Washington – Ranchers will soon get more use of the 160 million acres of government land considered appropriate for livestock grazing.
New regulations issued Thursday by the Interior Department will require ranchers to either use the grazing lands they lease from the government or give up their permits so others can use them.
Any ranchers who leave acreage idle for more than a year could lose their grazing permits, which are generally issued for 10 years.
The department’s Bureau of Land Management had been letting ranchers keep the permits as long as they didn’t go more than three years without using the acreage for grazing.

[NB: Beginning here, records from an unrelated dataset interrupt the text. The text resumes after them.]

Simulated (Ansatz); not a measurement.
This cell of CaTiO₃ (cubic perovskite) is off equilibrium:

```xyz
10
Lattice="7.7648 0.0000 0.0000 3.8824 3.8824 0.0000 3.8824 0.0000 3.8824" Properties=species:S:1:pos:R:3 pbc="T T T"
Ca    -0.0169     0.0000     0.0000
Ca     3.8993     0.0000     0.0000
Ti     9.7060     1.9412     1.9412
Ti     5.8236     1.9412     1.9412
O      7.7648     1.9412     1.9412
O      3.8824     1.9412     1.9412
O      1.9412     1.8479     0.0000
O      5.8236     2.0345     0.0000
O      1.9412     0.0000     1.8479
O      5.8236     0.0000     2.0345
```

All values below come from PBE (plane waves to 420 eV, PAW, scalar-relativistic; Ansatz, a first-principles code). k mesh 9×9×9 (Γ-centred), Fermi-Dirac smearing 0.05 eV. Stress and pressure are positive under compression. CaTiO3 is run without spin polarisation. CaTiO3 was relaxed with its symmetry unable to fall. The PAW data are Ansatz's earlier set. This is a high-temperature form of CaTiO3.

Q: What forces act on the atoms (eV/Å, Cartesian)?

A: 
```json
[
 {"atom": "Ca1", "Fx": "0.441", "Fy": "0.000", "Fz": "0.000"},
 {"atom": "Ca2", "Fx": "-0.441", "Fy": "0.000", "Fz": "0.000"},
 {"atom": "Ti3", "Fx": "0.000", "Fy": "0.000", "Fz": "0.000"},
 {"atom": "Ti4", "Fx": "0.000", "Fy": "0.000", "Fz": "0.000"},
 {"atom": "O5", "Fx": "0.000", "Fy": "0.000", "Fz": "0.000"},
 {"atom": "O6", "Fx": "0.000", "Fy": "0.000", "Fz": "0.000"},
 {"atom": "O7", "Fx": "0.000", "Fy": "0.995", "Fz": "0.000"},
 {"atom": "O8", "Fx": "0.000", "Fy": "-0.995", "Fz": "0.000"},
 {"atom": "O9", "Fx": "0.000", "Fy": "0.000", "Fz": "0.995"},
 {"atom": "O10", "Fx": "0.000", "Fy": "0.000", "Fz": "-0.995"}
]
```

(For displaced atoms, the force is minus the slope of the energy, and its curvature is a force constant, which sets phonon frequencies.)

“Conservation use” permits that let ranchers keep the land idle and ungrazed for up to 10 years will no longer be issued.
“What in the past may have been an acceptable rest rotation for two or three years – I think we’ve learned it may not be important to rest it for that time,” said Steve Pilcher, executive vice president for the Montana Stockgrowers Association.
Pilcher said managed grazing keeps grasslands healthier than leaving them idle because it stimulates plant growth. Plants deteriorate if they’re not grazed, he said.
The BLM also will have to conduct additional studies and monitor any environmental degradation on acreage leased to ranchers before it halts grazing on it.
Environmentalists said the Bush administration is trying to eliminate protections for public lands by allowing more time before harmful grazing can be stopped and reducing the amount of public input on grazing decisions.
“It’s bad news,” said John Horning, executive director of Forest Guardians, a Santa Fe conservation group. “It reinstates a 19th-century mind-set. It creates a special class where cowboys and ranchers are the dominant users of our public lands.”